Agencies' homeland security spending may bolster high-tech sector

Innovative homeland security products could enable some investors to buck the downward trend in the general high-tech sector, several venture capitalists said Tuesday.

"I contend that security investments are holding their own and are escalating," Michelle Kraus, founder of Accelerator Group, said during a conference sponsored by the Council of Security and Strategic Technology Organizations.

Kraus, who moderated a panel discussion on security-investment trends and opportunities, said "investments are being made every day" in firewalls, authentication technology, routers and other technology products that could help protect critical infrastructures and information networks.

Other promising investments opportunities include scanning devices, detection systems and information management applications, Kraus said. She also pointed to wireless and handheld devices as a "burgeoning area" for security investments.

"The bottom line is, there are opportunities for investment in security technologies and services," Kraus said. "There's money being spent in these areas."

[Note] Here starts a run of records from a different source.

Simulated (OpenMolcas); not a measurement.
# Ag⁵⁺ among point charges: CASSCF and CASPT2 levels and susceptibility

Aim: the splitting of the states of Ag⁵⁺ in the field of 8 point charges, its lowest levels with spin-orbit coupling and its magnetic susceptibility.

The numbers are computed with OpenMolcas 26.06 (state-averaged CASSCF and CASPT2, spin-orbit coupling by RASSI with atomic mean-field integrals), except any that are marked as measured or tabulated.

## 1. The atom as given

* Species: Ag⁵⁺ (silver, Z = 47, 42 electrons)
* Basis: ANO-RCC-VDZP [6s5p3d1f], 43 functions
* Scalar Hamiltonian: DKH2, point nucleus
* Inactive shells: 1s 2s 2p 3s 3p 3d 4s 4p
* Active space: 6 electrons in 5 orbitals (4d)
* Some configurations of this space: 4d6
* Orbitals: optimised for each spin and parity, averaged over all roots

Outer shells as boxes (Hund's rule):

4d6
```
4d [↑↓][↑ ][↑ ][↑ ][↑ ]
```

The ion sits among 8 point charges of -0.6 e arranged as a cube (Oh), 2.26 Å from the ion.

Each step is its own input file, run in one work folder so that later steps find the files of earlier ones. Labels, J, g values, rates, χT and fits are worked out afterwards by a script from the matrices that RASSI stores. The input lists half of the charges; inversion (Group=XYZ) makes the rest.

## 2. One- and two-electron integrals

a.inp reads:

Since the Sept. 11, 2001, terrorist attacks there have been 66 mergers and acquisitions involving companies that are developing homeland security technologies, according to Richard Phillips, vice president of Houlihan Lokey Howard & Zukin, a Los Angeles-based investment firm.

"This is where the dollars are flowing," Phillips said. "This is one of the few industries where we're actually seeing an active market [for initial public offerings of stock]. And the IPOs have, for the most part, performed extremely well."

But Kraus cautioned that the security markets are large and diversified, without a clear leader. "The question is, how do you decide which companies [to fund]?" she told potential investors. "Choose carefully as you go forward-because there's going to be a lot of consolidation."

Private venture-capital firms are not alone in their careful quest for promising security technologies. Small startup companies that might not appear on the larger firms' radar screens-and have never done business with the government-might find a potential investor in In-Q-Tel, a strategic venture-capital arm of the CIA that serves as a "catalyst" for emerging technologies.

"We're on the lookout for interesting technologies that could help solve agency problems, and we've got money to spend," said Kim Cook, In-Q-Tel's director of Technology Assessments. "Typically, we're looking at early-stage companies with commercial technologies that are of value to the agency."

Cook said other federal agencies have shown "great interest" in adopting the In-Q-Tel model. She said the Army, for example, recently issued a broad agency announcement to hire a venture capital-type firm to speed development of technologies to meet the Army's specific needs.

Cook said she expects that trend to continue within the Defense Department and the proposed Homeland Security Department. "But it's not a one-size-fits-all approach," she said. "Different agencies have different needs."